Isn't it best to use a tar ?
cd /olddirectory tar cvf - . | (cd /newdirectory ; tar xvf - )
Will put everything across and keep perms / times etc
Neil.
From: Neil Marjoram
Isn't it best to use a tar ?
cd /olddirectory tar cvf - . | (cd /newdirectory ; tar xvf - )
Will put everything across and keep perms / times etc
as a belt and braces person this is also the way I would approach it, except that I would explicitly create an intermediate tarball so I had a backup to fall back on if it all went horribly wrong.
Keith
Neil Marjoram n.marjoram@vam.ac.uk writes:
Isn't it best to use a tar ?
cd /olddirectory tar cvf - . | (cd /newdirectory ; tar xvf - )
Will put everything across and keep perms / times etc
Why bother when mv does the job faster and more simply?
I don't like mv, if something goes wrong you may be left with nothing! Or full root filesystems (god bless programmers). With the tar you will keep the old dir whilst you check everything is OK in the new, then you can delete the old. For the paranoid back the whole thing up to a separate tar before you do anything at all, then as Keith says you will have a backup to fall back on when it all goes wrong.
BTW the tar is very quick, used it on Solaris for years to copy over whole filesystems when they run out of space, keeps links and everything so never need to worry. Use it now a lot to shift things.
Neil.
On Mon, 2003-06-16 at 11:52, Richard Kettlewell wrote:
Neil Marjoram n.marjoram@vam.ac.uk writes:
Isn't it best to use a tar ?
cd /olddirectory tar cvf - . | (cd /newdirectory ; tar xvf - )
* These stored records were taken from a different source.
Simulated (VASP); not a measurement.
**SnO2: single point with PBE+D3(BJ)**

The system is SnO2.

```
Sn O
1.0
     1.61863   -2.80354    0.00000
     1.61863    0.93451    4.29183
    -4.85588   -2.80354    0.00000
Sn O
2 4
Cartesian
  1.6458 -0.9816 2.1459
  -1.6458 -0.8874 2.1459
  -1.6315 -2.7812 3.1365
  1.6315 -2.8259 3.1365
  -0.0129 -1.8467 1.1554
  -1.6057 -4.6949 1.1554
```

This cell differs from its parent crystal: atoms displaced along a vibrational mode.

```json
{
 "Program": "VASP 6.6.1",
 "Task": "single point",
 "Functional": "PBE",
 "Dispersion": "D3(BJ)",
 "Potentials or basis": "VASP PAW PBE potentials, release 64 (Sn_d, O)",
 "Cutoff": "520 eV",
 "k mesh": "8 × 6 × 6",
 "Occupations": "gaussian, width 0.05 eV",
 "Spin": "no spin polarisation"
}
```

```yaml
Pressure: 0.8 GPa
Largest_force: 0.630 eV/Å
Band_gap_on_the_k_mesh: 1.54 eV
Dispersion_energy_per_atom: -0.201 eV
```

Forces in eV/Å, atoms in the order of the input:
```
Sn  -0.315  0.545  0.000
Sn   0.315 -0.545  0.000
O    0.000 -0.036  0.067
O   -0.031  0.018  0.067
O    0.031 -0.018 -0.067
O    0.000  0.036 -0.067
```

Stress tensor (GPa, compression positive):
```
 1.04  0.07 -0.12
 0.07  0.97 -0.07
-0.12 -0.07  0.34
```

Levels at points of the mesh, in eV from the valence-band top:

Will put everything across and keep perms / times etc
Why bother when mv does the job faster and more simply?
Neil Marjoram n.marjoram@vam.ac.uk writes:
I don't like mv, if something goes wrong you may be left with nothing! Or full root filesystems (god bless programmers).
I think you must have missed the detail that the move is within a single filesystem in this particular case.